Bitcoin Supply in Profit Recovers to 63.3% but Short-Term Holders Still Underwater

Bitcoin's on-chain profit metric has clawed back ground in recent weeks, but the data suggests the market hasn't fully shaken off the weakness that set in earlier this year. The percentage of Bitcoin supply in profit — a 7-day simple moving average — stood at 63.3% on May 18, up from a March low of 53.6% but still about 10 percentage points below January's levels and well under the historical cumulative average of roughly 76.9%.

Still below the norm

The current 63.3% reading means nearly two-thirds of Bitcoin's circulating supply is sitting on unrealized gains, but that's a far cry from the peaks seen earlier in 2026. The metric had been above 72% in January before sliding through February and March. While the recovery off the March low is notable, the gap to the long-term average suggests plenty of holders bought in at higher prices and haven't seen those positions turn green yet.

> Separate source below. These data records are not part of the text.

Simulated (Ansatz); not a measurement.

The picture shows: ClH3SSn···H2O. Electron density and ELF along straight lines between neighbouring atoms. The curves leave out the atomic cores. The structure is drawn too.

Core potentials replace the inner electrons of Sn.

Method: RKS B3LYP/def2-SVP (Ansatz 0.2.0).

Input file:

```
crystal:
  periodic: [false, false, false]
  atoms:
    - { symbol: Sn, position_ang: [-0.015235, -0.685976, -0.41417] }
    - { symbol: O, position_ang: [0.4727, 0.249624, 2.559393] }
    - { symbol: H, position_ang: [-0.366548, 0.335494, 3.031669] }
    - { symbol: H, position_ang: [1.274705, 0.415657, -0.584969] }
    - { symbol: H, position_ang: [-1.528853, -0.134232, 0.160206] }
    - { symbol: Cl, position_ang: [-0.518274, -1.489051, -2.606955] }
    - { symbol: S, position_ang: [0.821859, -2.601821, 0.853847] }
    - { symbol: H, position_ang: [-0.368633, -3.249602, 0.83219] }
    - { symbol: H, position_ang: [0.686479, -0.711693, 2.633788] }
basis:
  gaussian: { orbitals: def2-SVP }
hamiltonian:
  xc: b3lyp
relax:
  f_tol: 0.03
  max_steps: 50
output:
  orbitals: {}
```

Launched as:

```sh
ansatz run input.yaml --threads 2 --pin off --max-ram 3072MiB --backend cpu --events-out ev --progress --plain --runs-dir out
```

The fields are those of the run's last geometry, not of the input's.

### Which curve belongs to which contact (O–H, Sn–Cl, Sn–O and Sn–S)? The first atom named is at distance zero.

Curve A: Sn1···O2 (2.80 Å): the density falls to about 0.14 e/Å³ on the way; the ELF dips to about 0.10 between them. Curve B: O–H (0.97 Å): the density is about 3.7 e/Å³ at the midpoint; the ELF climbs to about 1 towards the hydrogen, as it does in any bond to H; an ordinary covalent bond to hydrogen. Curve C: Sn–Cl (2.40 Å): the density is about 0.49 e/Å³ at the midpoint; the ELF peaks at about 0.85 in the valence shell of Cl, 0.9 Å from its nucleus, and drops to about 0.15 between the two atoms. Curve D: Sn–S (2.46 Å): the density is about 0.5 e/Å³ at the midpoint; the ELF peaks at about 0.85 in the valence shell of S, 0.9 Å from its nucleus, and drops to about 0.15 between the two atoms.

Short-term holders in the red

A closer look at short-term holders — typically defined as addresses that have held coins for 155 days or less — shows a more fragile picture. The Short-Term Holder Spent Output Profit Ratio (STH-SOPR) 7-day SMA was 0.9994 on May 18, just below the neutral 1.0 mark that separates profit-taking from loss realization. That means the average short-term holder who moved coins in the past week took a slight loss. The metric had recovered from a cycle low of 0.967 in early February and stabilized in the 1.001-1.009 range through April, but it slipped back below parity recently.

The $76,000–$77,000 line

Analyst Axel Adler Jr., who tracks these metrics, describes the current phase as a recovery that hasn't fully normalized. He maintains a neutral stance with a cautious bias, pointing to a critical price zone between $76,000 and $77,000. Bitcoin traded around $76,900 at the time of the analysis and was at $77,015 at press time. If the price can hold above that band, Adler argues, STH-SOPR could push back above 1.0. A drop to the $73,000–$74,000 range, however, could drag the metric to 0.98–0.99, signaling deeper short-term pain.

What a real reversal would look like

Adler lays out a few concrete markers for a stronger confirmation of a trend change. STH-SOPR would need to stay above 1.0 for five to seven consecutive days. Bitcoin itself would need to climb above $78,000 to $80,000. And the supply-in-profit figure would have to move toward the 68%–70% range. None of those conditions are met yet, leaving the market in a gray zone.

For now, Bitcoin is hugging the lower boundary of Adler's critical zone. Whether it can hold or slips further will likely determine whether short-term holders start to feel relief — or more pain.